Michigan: Government Takes Away Right to Farm
MICHIGAN RESIDENTS lost their right to farm this week because of a new ruling by the Michigan Commission of Agriculture and Rural Development. Gail Philburn of the Michigan Sierra Club told Michigan Live, the new changes “effectively remove Right to Farm Act protection for many urban and suburban backyard farmers raising small numbers of animals.” [Almost all such small farms are operated by White families. — Ed.]
Backyard and urban farming were previously protected by Michigan’s Right to Farm Act. The Commission ruled that the Right to Farm Act protections no longer apply to many homeowners who keep small numbers of livestock.
Kim White, who raises chickens and rabbits, said, “They don’t want us little guys feeding ourselves. They want us to go all to the big farms. They want to do away with small farms and I believe that is what’s motivating it.”
The ruling will allow local governments to arbitrarily ban goats, chickens, and beehives on any property where there are 13 homes within one eighth mile or a residence within 250 feet of the property, according to Michigan Public Radio.
The Right to Farm Act was created in 1981 to protect farmers from the complaints of people from the city who moved to the country and then attempted to make it more urban with anti-farming ordinances. The new changes affect residents of rural Michigan too. It is not simply an urban or suburban concern.
Shady Grove Farm in Gwinn, Michigan is the six and a half acre home to 150 egg-laying hens that provide eggs to a local co-op and a local restaurant. The small Michigan farm also homes sheep for wool and a few turkeys and meat chickens to provide fresh, healthy, local poultry.
“We produce food with integrity,” Randy Buchler told The Blaze about Shady Grove Farm. “Everything we do here is 100 percent natural — we like to say it’s beyond organic.
We take a lot of pride and care in what we’re doing here.” Shady Grove Farm was doing its part to bring healthy, local, organic food to the tables of Gwinn residents, and it mirrors the attitudes of hundreds of other small farming operations in Michigan and thousands of others popping up around the nation.
The ruling comes within days of a report by the World Health Organization that stated the world is currently in grave danger of entering a post-antibiotic era. The WHO’s director-general Dr. Margaret Chan argued that the antibiotic use in our industrialized food supply is the worst offender adding to the global crisis.
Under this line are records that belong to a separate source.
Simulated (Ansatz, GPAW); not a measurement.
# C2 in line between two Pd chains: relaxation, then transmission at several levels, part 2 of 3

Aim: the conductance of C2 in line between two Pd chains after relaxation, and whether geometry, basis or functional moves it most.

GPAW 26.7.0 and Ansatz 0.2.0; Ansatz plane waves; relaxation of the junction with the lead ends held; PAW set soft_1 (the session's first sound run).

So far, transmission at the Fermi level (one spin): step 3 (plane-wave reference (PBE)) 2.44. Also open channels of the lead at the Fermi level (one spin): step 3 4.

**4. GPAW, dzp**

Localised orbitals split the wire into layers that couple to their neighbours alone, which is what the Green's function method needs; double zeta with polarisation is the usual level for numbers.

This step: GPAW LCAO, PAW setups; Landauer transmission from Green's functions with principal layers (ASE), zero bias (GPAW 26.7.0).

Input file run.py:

“The Michigan Agriculture Commission passed up an opportunity to support one of the hottest trends in food in Michigan – public demand for access to more local, healthy, sustainable food,” Gail Philbin told MLive.
Meanwhile, neighboring Indiana Governor Mike Pence signed Senate Bill 179 a few weeks before which freed up poultry and egg sales from local and state regulation.
Yesterday, the USDA Secretary Tom Vilsack announced massive funding to support research about small and medium-sized family farms, such as small farms ability to build-up local and regional economic systems. “There’s a lot of unnecessary legal action being taken against small farms who are doing good things in their communities,” said Randy Buchler, who is also on the board of directors for the Michigan Small Farm Council.
The Michigan Small Farm Council actively fought to support Michigan farming freedom, but ultimately the Commission voted to approve the new restrictions.
“Farm Bureau has become another special interest beholden to big business and out of touch with small farmers, and constitutional and property rights of the little guy,” Pine Hallow Farms wrote to the Michigan Small Farm Council.
The Michigan Farm Bureau endorsed the new regulatory changes. Matthew Kapp, government relations specialist with Michigan Farm Bureau, told MLive that the members weighed in and felt that people raising livestock need to conform to local zoning ordinances. The Farm Bureau did not feel Michigan’s Right To Farm Act was meant to protect the smaller farms, and ultimately the Michigan Commission of Agriculture and Rural Development agreed.
* * *
Source: Healthy Child, Healthy World
Did the Michigan legislature pass this law or is it the product of unelected “officials”?
Looks like it is a bureaucratic decision by a commission. But take heart — now that the criminals masquerading as judges and legislators have established the precedent that laws and constitutions mean only what they say they mean, we can take advantage of that. When our time comes, we can simply declare that all of their laws actually mean that the criminals themselves, and their pet anthropoids, have to take a quick hike to Antarctica. They will be allowed to take their possessions along, of course — in a handy backpack.